When will that upswing arrive? That is hard to predict, but Swatch Group’s over-reliance on Chinese customers makes it more dependent that most on a return to growth on the mainland and its satellites.
The ongoing real estate crisis in China — an in-country version of the 2009 global financial crisis triggered by bad mortgages and other risky lending — has a long way to run.
This not only affects spending on luxury goods at home, it is also stopping Chinese customers from travelling abroad and spending in global hot spots like London, Paris, Milan and Geneva.
According to the Economist Intelligence Unit, Chinese households made 101 million cross-border trips in 2023, equivalent to 60% of its 2019 levels.
Of those, more than 70% of the trips were to Hong Kong, Macau and Taiwan, suggesting that the number of trips elsewhere in 2023 reached 2.4 million, only two-thirds of its 2019 levels. Forecasts for Chinese tourism in 2024 are no better.
Swatch Group is likely to take time to recover its peak sales performance of CHF 7.9 billion in 2023. Its turnover dropped by 10.7% to CHF 3.4 billion for the first half of 2024, suggesting it will lose around CHF 1 billion in sales this year.
That is not an existential crisis, and Swatch Group is right to maintain its investment in skills so that it is ready for a turnaround that may already be underway in Europe and America.

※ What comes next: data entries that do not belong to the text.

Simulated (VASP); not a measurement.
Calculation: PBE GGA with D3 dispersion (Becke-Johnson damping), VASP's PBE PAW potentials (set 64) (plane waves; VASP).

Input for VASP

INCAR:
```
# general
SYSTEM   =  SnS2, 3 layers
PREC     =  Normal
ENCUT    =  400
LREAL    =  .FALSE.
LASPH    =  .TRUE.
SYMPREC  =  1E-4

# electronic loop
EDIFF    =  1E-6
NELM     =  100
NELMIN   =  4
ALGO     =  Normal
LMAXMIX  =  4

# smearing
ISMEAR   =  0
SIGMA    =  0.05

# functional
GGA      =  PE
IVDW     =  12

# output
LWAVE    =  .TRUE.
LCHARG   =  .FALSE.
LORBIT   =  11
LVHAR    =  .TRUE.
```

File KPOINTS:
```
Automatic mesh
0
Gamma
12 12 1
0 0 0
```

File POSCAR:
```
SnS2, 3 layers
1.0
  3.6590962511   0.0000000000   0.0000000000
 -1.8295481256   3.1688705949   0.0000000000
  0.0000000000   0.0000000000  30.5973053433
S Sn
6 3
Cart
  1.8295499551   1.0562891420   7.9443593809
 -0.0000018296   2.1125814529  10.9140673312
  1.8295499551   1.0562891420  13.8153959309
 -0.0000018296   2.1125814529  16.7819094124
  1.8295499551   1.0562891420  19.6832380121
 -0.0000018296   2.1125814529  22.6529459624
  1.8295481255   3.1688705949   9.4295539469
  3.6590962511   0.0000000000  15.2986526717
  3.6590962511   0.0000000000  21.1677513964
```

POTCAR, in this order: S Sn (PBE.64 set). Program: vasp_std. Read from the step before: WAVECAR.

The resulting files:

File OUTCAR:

It also has a couple of aces up its sleeve. Swatch’s MoonSwatch sales have created millions more potential customers for its more premium timepieces, and Rado has quietly established itself as one of the strongest brands in India; viewed by many as the next big growth market for Swiss watches.
It is impossible for huge verticalised groups like Swatch to duck, weave and hustle like smaller independents can in a downturn, but its scale and financial firepower gives it the ability to ride out a recession and prepare for the next upturn.